Callas united so-called high culture and pop culture, without compromising her repertoire. Her performances caused a clamour at world-class institutions including Milan’s La Scala and New York’s Metropolitan Opera, and she collaborated with the likes of Luchino Visconti, Franco Zeffirelli and Leonard Bernstein, as well as Pier Paolo Pasolini (who cast her in the non-singing title role of his 1969 movie Medea, some years after her final concerts). She was also beamed to prime-time TV audiences, such as her 1956 appearance on The Ed Sullivan Show,where she sang Vissi d’arte (I lived for art), an aria from Giacomo Puccini’s 1899 opera Tosca.

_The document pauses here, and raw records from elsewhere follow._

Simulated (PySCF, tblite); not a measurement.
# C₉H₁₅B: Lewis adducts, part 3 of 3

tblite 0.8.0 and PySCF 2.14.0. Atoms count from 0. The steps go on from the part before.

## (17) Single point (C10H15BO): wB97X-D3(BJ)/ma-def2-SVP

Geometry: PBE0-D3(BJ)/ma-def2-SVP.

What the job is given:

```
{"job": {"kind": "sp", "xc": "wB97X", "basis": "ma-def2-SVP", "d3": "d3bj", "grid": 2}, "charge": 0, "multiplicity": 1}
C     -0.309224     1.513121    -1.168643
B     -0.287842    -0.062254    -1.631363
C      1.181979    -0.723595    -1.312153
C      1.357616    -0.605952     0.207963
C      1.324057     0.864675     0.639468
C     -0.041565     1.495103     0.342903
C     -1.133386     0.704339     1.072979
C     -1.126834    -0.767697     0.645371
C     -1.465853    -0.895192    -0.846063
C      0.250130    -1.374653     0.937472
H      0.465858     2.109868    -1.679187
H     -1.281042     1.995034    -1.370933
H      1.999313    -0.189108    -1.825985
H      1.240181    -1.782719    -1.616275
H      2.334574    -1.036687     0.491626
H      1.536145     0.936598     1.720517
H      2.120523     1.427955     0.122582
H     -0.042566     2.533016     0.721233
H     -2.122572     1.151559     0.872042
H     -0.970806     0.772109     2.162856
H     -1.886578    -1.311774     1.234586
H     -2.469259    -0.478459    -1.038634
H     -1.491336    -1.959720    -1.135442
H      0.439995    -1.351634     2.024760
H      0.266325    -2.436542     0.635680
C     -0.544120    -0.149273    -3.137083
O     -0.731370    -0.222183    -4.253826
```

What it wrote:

Certainly, Callas’s private life drew heightened levels of mainstream publicity and intrusion, intensified by those who should have protected her but exploited her talents instead, including her parents and sister; her much older husband; her lover Aristotle Onassis (who would eventually marry Jackie Kennedy, but continue to pursue Callas). Such dramas – and her transformation from “ugly duckling” to fashion siren with flashing eyes and dazzling jewels – have fuelled decades of gossip columns and biographies. Ultimately, even Callas’s trolls are struck silent by her voice: captivating rather than simply pretty; fiery, imperious and tender in turn.

The defining diva

The image of Callas as an archetypal diva, and the notion that the goddess-star should suffer for her art, is loaded; there is no equivalent that positions a male divo on quite the same pedestal, or exposes them to the same judgements. Yet Callas did arguably channel real-life trauma and conflict into her musical delivery, and seemed bound by the notion of “destiny”.

Her exacting standards underpinned a high-maintenance reputation; she also made no secret of her impoverished upbringing or early career. “Be careful when you say ‘ghetto’… music comes from there,” she told French journalist Philippe Caloni in her final interview (1977). “I’ve almost never seen a great musician who had an upper-class background. There’s something good about ghettos because if you come from there, it makes you want more. It makes you say, ‘One day I’ll be someone’.”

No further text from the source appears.